Man (85) jailed for sexually abusing his adopted daughter appeals conviction

Man had been sentenced to three-and-a-half years in prison for abuse over 10-year period

An 85-year-old taxi driver who was jailed for sexually abusing his adopted daughter over a 10-year period has appealed against his conviction, arguing that “missing” evidence made his trial unfair.

In November 2019, John Walker, described by his daughter as "an evil man, a dangerous man", was found guilty by a jury of 40 counts of indecently and sexually assaulting her over a 10-year period between 1990 and 2000, when she was aged between eight and 18 years old.

Walkers' victim, Jennifer Kelly, waived her right to anonymity, allowing him to be named in reporting the case at Dublin Circuit Criminal Court.

The trial jury returned a unanimous guilty verdict on all counts against Walker, who was jailed for three-and-a-half years in December 2019.

In an emotional victim impact statement read out in court, Ms Kelly, said he had “no regard, no remorse, no humanity”.

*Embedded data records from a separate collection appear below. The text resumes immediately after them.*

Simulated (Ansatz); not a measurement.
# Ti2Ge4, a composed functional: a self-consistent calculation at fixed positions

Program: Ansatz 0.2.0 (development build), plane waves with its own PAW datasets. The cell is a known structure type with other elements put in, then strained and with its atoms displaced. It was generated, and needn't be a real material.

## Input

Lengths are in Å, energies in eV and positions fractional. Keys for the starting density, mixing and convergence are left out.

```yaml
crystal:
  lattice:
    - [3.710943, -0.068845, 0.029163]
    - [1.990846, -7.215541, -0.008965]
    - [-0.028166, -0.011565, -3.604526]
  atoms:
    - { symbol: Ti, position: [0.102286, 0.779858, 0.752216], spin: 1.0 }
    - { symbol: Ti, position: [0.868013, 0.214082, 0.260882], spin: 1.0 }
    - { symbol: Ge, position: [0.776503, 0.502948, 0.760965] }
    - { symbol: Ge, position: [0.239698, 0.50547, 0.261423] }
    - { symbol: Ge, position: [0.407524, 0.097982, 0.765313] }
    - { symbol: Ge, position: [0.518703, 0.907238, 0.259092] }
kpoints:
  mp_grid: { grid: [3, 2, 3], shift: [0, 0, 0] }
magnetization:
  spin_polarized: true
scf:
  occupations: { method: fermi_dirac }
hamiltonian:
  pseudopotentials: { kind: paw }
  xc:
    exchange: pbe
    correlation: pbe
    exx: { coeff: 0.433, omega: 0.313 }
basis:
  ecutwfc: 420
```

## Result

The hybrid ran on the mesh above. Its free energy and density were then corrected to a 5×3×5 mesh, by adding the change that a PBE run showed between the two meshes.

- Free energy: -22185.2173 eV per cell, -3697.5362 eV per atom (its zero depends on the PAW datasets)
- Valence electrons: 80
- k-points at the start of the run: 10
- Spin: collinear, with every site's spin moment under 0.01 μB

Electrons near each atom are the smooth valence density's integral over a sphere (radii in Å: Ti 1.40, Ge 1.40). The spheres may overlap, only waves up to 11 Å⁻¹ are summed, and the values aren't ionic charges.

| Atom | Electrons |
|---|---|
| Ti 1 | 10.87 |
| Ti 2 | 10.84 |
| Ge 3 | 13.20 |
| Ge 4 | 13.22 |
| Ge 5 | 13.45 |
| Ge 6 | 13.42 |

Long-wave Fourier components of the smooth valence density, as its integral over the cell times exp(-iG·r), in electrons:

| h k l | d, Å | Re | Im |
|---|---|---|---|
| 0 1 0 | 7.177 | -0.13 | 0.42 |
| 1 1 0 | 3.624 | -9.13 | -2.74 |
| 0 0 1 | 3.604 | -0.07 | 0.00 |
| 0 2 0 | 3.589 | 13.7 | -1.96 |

“I was your child – your little girl – and you manipulated and abused me for your own gratification,” she said. “You were my dad but you are an evil man, a dangerous man.

“I am a victim of 10 years of unrelenting sexual and emotional abuse at the hands of you, my father. The person who was supposed to protect me from the monsters was the monster,” she said.

Walker, with an address in The Cova, Whitehall Road, Perrystown, Dublin 12, had pleaded not guilty to indecently and sexually assaulting his daughter at his home address and their previous home address at Kilmashogue Grove, Greenpark, Dublin 12, between June 1990 and April 2000. At the time of the trial, Walker had no previous convictions and still maintains his innocence.

On Tuesday at the Court of Appeal, Giollaíosa Ó Lideadha SC, for the appellant, said that there were three grounds of appeal in his submissions to the court.

Mr Ó Lideadha said that as two witnesses were unable to give evidence at the trial, trial judge Ms Justice Patricia Ryan should have given the jury a warning about evidence corroboration and a more strenuous warning to the jury about the delay in the case.

Counsel said his third ground of appeal was that his client’s ability to pursue a line of defence could have been reasonably damaged by the “missing evidence” of these two witnesses.

Mr Ó Lideadha said that the victim’s mother was deceased at the time of the trial and that her evidence could have shed light on whether or not there was a lock put on the victim’s bedroom door, which was denied by Walker.

Counsel also said that in the trial, it was remarked by the victim that on one occasion when she was in bed with her mother, Walker got into the bed and started abusing her.

Another unavailable witness was a teacher who, at the time of the trial, was suffering with dementia. Ms Kelly told the trial that the teacher witnessed her get sick when a programme on child safety, called Stay Safe, was delivered by the teacher to her sixth-class pupils.

Mr Ó Lideadha said that while a warning to the jury about the delay between the offending and the trial was given, it was not a “full-blooded” warning.

Counsel said that while the judge did deliver a delay warning over the missing witnesses, she had also added the comment that “you might think them irrelevant” to the jury. Mr Ó Lideadha said that this comment might have undermined the force of the judge’s warning about missing witnesses.

Counsel said that a corroborating evidence warning was not given to the jury, despite an application from the defence to do so.

A corroboration warning is a warning the judge gives the jury, which highlights the dangers of convicting a defendant on the basis of uncorroborated evidence.

Mr Ó Lideadha said that while none of the three grounds by themselves were “killer punches”, if taken together he submitted that they amounted to “real grounds for concern” regarding the fairness of the trial.


Monika Leech BL, for the State, said that there was “no evidence” before the trial that Ms Kelly told the teacher about the abuse. Ms Leech said that there also was nothing to say that the teacher’s evidence would be significant and that there was no evidence raised at trial about the relationship between Ms Kelly and the teacher.

Counsel said that “speculation” about what evidence the teacher might have had was not of any assistance.

Regarding Ms Kelly’s deceased mother, Counsel said that the victim could not bring herself to ever tell her mother about the abuse and no disclosures of any type were made by her to her mother.

Ms Leech said that the trial judge charged the jury as she did because “the evidence of Jennifer Kelly was very strong and compelling in the circumstances” and that the trial judge had urged the jury to use “common sense”.

Counsel said that in the trial there was only a “remark” about the lock on the bedroom door and that the abuse had also taken place at other locations in the house and in Walker’s car.

Ms Leech said that whether or not there was a lock on the bedroom door and the potential evidence of the two witnesses never formed a “significant” part of the prosecution’s case at trial and therefore were not enough for the conviction to be set aside.

Presiding judge Mr Justice George Birmingham said the court would reserve judgement in the case.